Category Descriptive Accounts

Type Publication Account

Permalink http://canmore.org.uk/event/1016987

There are three settings of stones in the field, two of which were excavated in 1970. The first now comprises three uprights, but excavation revealed that there were originally eight set out in a rectangular arrangement with the largest stones at the corners. There are four stones of the second setting, but it too had originally comprised eight uprights. Charcoal and cremated bones survived from the prehistoric period but it is likely that the sites had been deliberately slighted in Victorian times, for a beer bottle was discovered under one of the toppled stones. The third setting consists of a massive boulder at the centre with two taller flanking stones, a layout that has been compared to that of the recumbent stone circles of Grampian.

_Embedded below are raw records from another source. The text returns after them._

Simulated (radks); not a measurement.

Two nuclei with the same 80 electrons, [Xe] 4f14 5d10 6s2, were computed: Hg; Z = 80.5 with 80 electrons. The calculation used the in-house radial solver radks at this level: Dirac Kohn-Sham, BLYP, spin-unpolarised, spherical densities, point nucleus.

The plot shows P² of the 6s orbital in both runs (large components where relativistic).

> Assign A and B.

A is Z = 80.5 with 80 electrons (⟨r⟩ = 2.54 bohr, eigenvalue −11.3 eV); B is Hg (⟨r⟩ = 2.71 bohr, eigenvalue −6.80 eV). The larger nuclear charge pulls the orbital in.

On the flat river-terrace to the south-east of the village there is an unusual medieval earthwork of a class known as homestead moats (NN 734466); described on early editions of Ordnance Survey maps as Praetorium and thought of as part of a Roman camp, it, is in fact a rectangular moat with an inner and formerly an outer bank, within which there would originally have been timber buildings and perhaps a wooden stockade associated with the inner bank. The ditch is about 15 m broad and the central area is about 1.5 m above the level of the surrounding ground. There is an entrance causeway on the eastern flank of the moat.

Further to the west there is a mound with a cupmarked stone (NN 731465), and to the west near Bridge of Lyon (and visible from the road) there is what may be a neolithic long cairn (NN 729465); to the south-west of the moat there is a fine standing stone some 2 m high (NN 731464).

Information from ‘Exploring Scotland’s Heritage: Fife and Tayside’, (1987).